FIELD was a temporary co-working incubator space for local entrepreneurs located in part of the site of the Preston Barracks redevelopment in Brighton. The developers U+I Plc ran the initiative and the intention was to use it to explore what Brighton & Hove’s entrepreneurial community needed from a potential permanent facility, which is part of the proposed redevelopment of Preston Barracks.
The current plans for the redevelopment of the Preston Barracks site started in July 2014. This £150 million scheme is part of a wider regeneration project involving neighbouring University land, which aims to transform four hectares of land located to the north of Brighton along Lewis Road - a main artery running into the city centre.
In 2014 the council exchanged contracts with the University of Brighton and developers U+I PlC. The partners then developed detailed plans in a process that included a number of public consultation events. In September 2017 planning consent was granted.
"The regeneration will ultimately deliver a mixed use quarter with homes and student accommodation, university and business space, and shops and cafes, spread across some 4 hectares. But the process of regeneration and transformation began... [in 2015], with meanwhile use of Preston Barracks." (2)
As it would take several years to develop the plans and get planning permission for the final development, the developers decided it would be worth finding a way to use the derelict Barracks site in the meantime to start activating the site and exploring the possibilities for its future.
As Sarah Chitty, Development Manager at U+I explains in an interview with Placemaking Resource,
"We wanted to find a worthwhile use for the space that would generate genuine value for the local community while we secured planning permission for the final development, so we entered into a lease agreement with the council in 2015...We also wanted to do something intelligent, which would inform and add value to one of the future buildings that would make up part of the final Masterplan proposals." (2)
The derelict former rifle range building at Preston Barracks was rapidly converted into a community space called FIELD House with workshops, a cafe and a shared events space. The co-working space focused on incubating local entrepreneurs, as there were plans for a permanent 4,600 square metre accelerator/incubator space for start-ups and SMEs within the development.
According to the FIELD website (1), the project had two central aims:
To empower entrepreneurial makers, inventors, engineers and product designers with the use of a diverse work space
To unite like-minded people, organisations and businesses to create a community that thrives on the free exchange of ideas between creative innovators and inventors.
Chitty describes the project as a, "workplace experiment, setting out to answer the question of what a future employment space looks like in Brighton, and how we could design a building at Preston Barracks that would be successful in the future". (2)
Eight Brighton start-ups and four local initiatives were hosted in the workshop space rent-free. Applicants were selected based on their use of innovation in design. Each entrepreneur was given a small amount of seed funding to kick-start their business and was supported with development advice. FIELD also provided a home for established local initiatives such the Old Tree botanical brewery. The common area also became a venue for locally led events such as up cycling workshops, community action team meetings and social events.

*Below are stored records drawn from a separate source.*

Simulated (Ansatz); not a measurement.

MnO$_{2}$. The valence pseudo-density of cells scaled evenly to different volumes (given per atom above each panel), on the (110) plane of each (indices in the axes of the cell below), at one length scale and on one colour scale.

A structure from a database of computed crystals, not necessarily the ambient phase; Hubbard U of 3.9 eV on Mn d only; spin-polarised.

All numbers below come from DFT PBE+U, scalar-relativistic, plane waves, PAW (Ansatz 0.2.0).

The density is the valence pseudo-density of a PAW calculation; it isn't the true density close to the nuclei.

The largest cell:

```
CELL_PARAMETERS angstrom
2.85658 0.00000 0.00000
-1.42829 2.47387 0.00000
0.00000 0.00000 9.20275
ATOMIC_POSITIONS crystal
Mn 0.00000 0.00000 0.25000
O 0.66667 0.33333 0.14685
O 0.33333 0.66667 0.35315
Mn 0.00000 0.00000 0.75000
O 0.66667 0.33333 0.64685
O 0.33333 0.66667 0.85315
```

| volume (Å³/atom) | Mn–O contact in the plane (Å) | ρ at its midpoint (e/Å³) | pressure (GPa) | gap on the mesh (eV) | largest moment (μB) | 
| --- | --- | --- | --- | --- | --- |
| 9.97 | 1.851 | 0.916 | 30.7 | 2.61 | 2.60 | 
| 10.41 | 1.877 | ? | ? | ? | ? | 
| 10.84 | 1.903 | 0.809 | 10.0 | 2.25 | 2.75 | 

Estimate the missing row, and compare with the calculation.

One of the groups hosted in the space was Community 21 - a collaborative practice initiated by the University of Brighton to get people engaged in community and neighbourhood planning, using fun and accessible tools and technology. They created the Placemaker Space at FIELD where they held workshops to bring planning toolkits to the community.
FIELD is funded by Coast to Capital Local Enterprise Partnership.
The permanent incubator space in the development is being delivered by U+I with £7.7 million backing, also from the Coast to Capital LEP.
Start-up and local initiatives using the space for their work and for events helped build an understanding of how the site could be used in the future. The space helped to inform developments on the site and was used by a diverse range of people from different parts of the city, civic and local authority and governmental groups with interest in sustainable development and public participation.
FIELD House was always intended to be a temporary space and closed prior to construction beginning. The initiative is estimated to have had the following local impacts:
2,500-plus people attended at events and activities organised at FIELD
An earnings increase for local businesses, ranging from 10-500 per cent
500 tonnes of wood diverted from the local waste stream
50-plus volunteering and work experience opportunities provided
300 unwanted bikes received from the local community for recycling
The entrepreneurs formed such a strong community that they have moved to new premises together, forming their own limited company, Leftfield, to spread the approach to others. Their new warehouse premises allows them to double their own workspace and, via Leftfield, sub-let space to more budding entrepreneurs.
What are the risks and challenges for initiating and also maintaining this initiative?
The challenge of this sort of space can be finding the right people to occupy the space and balancing the need for flexibility with business and safety imperative.
There is also a reputational risk when a meanwhile space inevitably closes when development starts.
This example shows the potential of meanwhile spaces to activate a space and bring new uses on site before development begins. It demonstrates how meanwhile use can generate specific lessons for development when the meanwhile use aligns with the future permanent use - in this case incubator space.